Academics

Grover earns Frisbey International Student Award

Using an Erickson Discovery Grant, Nakul Grover traveled to Bangladesh to research Muslim refugees displaced by turmoil in Myanmar. 

Nakul Grover Credit: Photo provided/Alex YuanAll Rights Reserved.

His work, which began in 2018, led to a book on the plight of the Rohingya people living in camps that he calls “the most severe form of ethnic cleansing” seen since the Holocaust. The book is titled “The Goddess of Peacocks.”

It earned Grover, now a senior dual majoring in chemical engineering and English in the integrated BA + MA program, the 2020 Ardeth and Norman Frisbey International Student Award for undergraduates. 

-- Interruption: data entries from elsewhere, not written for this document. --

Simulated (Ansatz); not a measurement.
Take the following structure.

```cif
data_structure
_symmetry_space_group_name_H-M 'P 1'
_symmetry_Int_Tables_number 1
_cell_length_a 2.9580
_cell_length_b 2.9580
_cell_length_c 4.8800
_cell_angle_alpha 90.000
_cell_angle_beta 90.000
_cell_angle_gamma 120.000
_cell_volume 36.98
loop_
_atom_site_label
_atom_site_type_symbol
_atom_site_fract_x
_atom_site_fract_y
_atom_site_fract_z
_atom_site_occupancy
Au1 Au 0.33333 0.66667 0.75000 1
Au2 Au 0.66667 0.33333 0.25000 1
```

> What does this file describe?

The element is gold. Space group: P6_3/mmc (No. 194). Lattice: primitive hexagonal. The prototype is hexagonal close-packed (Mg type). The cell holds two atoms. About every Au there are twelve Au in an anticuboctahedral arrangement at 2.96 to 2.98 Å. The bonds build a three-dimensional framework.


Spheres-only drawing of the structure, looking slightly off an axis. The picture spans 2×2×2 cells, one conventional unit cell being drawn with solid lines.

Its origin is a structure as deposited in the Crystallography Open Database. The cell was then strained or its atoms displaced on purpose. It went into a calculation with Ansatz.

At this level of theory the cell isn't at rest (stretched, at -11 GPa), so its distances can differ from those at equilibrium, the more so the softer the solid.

The award recognizes undergraduate students who have contributed significantly to furthering international understanding. The student’s contributions could consist of academic, athletic or extracurricular campus activity and/or community involvement in school or civic group programs or service projects.

A nominator said Grover’s book is the definitive refugee story that includes key players from India, Myanmar and the United States. 

“Grover constructed a brilliant collection of short stories, each of which takes up a different character’s narrative thread,” a nominator said. “He developed this thesis further — by more than a hundred pages — for his master’s thesis. He struck at the heart of characters, giving each a role to play: the exploiter, the ignorer, and the one who is desperate, the one defeated. How better to understand the crisis of a people than to delve into their most intimate aspirations?”

The thesis earned Grover the Center of Global Studies Thesis Prize.

Grover was also nominated for his three-year commitment to the Presidential Leadership Academy, which is designed to give undergraduate students the leadership fundamentals needed to thrive in an environment in which multiple dimensions of an issue are explored, diverse viewpoints are welcomed and heard and a fully informed and respectful discourse ensues that leads to sound action. 

In addition to serving on the Presidential Leadership Academy, Grover is a Schreyer Scholar and Paterno Fellow.